Seeing Through the Crustal Memory Effect
In order to better understand the size and longevity of a Crustal Memory Effect (CME) we started by compiling a new multiple sulfur isotope database with extensive sample-specific metadata. After interrogating this database, we found that the MSI record is very biased, with a handful of locations accounting for an outsized proportion of the data. After accounting for these biases we showed that the CME is likely spatially variable, but also that it must be much smaller than previous estimates, which means we can see through the CME and still use the MSI record to trace atmospheric oxygenation.

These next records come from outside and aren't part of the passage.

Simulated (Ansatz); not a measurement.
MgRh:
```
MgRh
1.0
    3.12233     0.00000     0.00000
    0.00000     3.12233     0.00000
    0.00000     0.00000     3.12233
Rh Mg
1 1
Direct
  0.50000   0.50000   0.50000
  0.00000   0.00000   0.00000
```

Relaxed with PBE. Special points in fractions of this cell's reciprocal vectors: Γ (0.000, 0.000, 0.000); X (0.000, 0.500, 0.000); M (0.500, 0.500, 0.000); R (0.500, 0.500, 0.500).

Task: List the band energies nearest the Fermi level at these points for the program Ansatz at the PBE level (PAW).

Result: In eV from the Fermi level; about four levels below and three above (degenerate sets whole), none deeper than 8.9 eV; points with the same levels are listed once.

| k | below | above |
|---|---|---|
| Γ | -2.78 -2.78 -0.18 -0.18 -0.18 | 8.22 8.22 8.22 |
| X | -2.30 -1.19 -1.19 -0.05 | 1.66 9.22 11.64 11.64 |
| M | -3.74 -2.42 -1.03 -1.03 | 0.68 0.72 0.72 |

The database we compiled is available with our paper, and can be explored using the interactive figure found at https://www.nature.com/articles/s41467-023-35820-w#Sec13 , or under the “S-MIF database app” tab. The database can also be accessed through GitHub and that version will be updated as new studies come out. https://github.com/buveges/Sulfur-MSI-Database
An Intermediate, Unstable Atmosphere in the Wake of the GOE
Having shown that the CME is not a significant impediment to interpreting the MSI record, we then set about trying to reconcile the two drastically different data sets from the Transvaal Basin (Poulton et al., 2021 vs. Izon and Lou et al., 2022). Using several statistical methods, as well as additional MSI data, we showed that the post 2.3 Ga reversions to anoxic atmospheres proposed by Poulton et al., (2022) must have been geologically rapid, on the order of 10’s of thousands of years. The scale and frequency of these oscillations implies that atmospheric oxygen concentrations after 2.3 Ga were predominantly above the threshold needed to inhibit S-MIF production/preservation, but were still fairly low and prone to collapse. This unstable atmospheric state may have lasted for upwards of 100 million years, and has significant implications for our understanding of the drivers and feedbacks associated with planetary oxygenation, and the evolution of life which needed to adapt to a new more oxidizing world.